Scientists Just Found Out How Space And Time Actually Moves

Spoiler: Space isn't empty and time's not in a straight line.
Very Large Array (VLA), one of the world's premier astronomical radio observatories, on the Plains of San Agustin 50 miles west of Socorro, New Mexico, which was used to help detect the sound of the universe.
ROBYN BECK via Getty Images
Very Large Array (VLA), one of the world's premier astronomical radio observatories, on the Plains of San Agustin 50 miles west of Socorro, New Mexico, which was used to help detect the sound of the universe.

Scientists have long thought the whole space-time-continuum thing might just move around us like the ocean – and now it seems, they finally have the evidence.

Hard to wrap your head around? Let us explain.

What did the scientists find?

The astrophysics community has theorised for years that the cosmos moves around us (and everything, in fact), in waves.

Rather than space being empty and time being linear, both are regularly interrupted by gravitational pulls from objects like, oh I don’t know, supermassive black holes.

This causes disruption everywhere, rippling space and time – meaning our universe may till be impacted by things which happened a long, long time ago.

Although, don’t get too excited – that doesn’t mean the human experience is impacted.

Still, that famous physicist Albert Einstein came up with the general theory of relativity back in 1915, but it was too difficult to actually prove.

But, telescopes from around Earth have now detected signs that there is actually a “gravitational wave background”, according to five papers published in the Astrophysical Journal Letters on Wednesday.

Michael Lam, astrophysicist at the SETI Institute and a member of the North American Nanohertz Observatory for Gravitational Waves (NANOGrav), told The Washington Post: “What we measure is the Earth kind of moving in this sea.

“It’s bobbing around – and it’s not just bobbing up and down, it’s bobbing in all directions.”

The papers were simultaneously published after teams in Europe, India, Australia and China all concluded the same thing from their separate studies.

They’ve been looking to find the “low-pitch hum of gravitational waves” through the universe, and washing “through our galaxy to warp space-time in a measurable way” for 15 years, NANOGrav chair Stephen Taylor said at a news briefing on Tuesday.

So yes, it’s also humming.

And yes, that noise is comparable to a “choir or an orchestra” according to another scientist on the NANOGrav collaboration, Xavier Siemens. He told the New York Times: “What we’re receiving is the sum of all those signals at once.”

“It’s really the first time that we have evidence of just this large-scale motion of everything in the universe,” co-director of NANOGrave Maura McLaughlin said.

So, how did they do it?

It all hinged on something called “pulsars”, invisible to the naked human eye, its a type of neutron star, the remains of a dead star.

It spins quickly and releases radio waves in a regular pulse meaning they became cosmic clocks.

Just to detect these ripples, the scientists had to build a detector that was “roughly the size of the galaxy”, according Michael Lam, a researcher with NANOGrav.

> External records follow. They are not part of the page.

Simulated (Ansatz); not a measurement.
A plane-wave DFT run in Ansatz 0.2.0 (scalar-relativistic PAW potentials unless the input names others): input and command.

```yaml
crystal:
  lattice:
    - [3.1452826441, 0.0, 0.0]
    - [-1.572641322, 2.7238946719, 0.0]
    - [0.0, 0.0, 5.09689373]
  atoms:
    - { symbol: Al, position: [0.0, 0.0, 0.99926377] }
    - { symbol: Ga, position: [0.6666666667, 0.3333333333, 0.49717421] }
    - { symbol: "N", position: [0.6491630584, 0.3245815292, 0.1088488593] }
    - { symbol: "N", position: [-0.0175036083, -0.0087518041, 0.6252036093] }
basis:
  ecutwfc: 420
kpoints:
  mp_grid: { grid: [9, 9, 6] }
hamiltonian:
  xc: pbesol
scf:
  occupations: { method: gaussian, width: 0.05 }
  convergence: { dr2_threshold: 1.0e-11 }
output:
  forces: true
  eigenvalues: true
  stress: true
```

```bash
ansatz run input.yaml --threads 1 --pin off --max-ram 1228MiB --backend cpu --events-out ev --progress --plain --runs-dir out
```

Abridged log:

Across 15 years, the scientists found these ripples would change every so often – suggesting they were being interrupted by gravitational waves.

This disruption could come from collisions between galaxies, which pushes supermassive black holes (at the centre of the galaxies) closer together, but scientists can’t be sure of that yet.

“Supermassive black hole binaries, slowly and calmly orbiting each other, are the tenors and bass of the cosmic opera,” according to Szabolcs Marka, an astrophysicist at Columbia university who was not involved with the research, in TIME magazine.

If it’s not coming from this though, the scientists said “we would need to come up with some explanation of where those supermassive black holes are hiding and why we’re not seeing their gravitational waves”.

They’re now looking to trace each wave or disruption back to a specific black hole, because at the moment the constant hum is much like standing in the middle of a party.

Well, that’s according to John Hopkins University’s astrophysicist Marc Kaminokowski who wasn’t involved in the research. He said the noise is like being unable to differentiate between a lot of different conversations, because “you’ll hear all of these people talking, but you won’t hear anything in particular”.

Anyway – how’s that existential crisis going?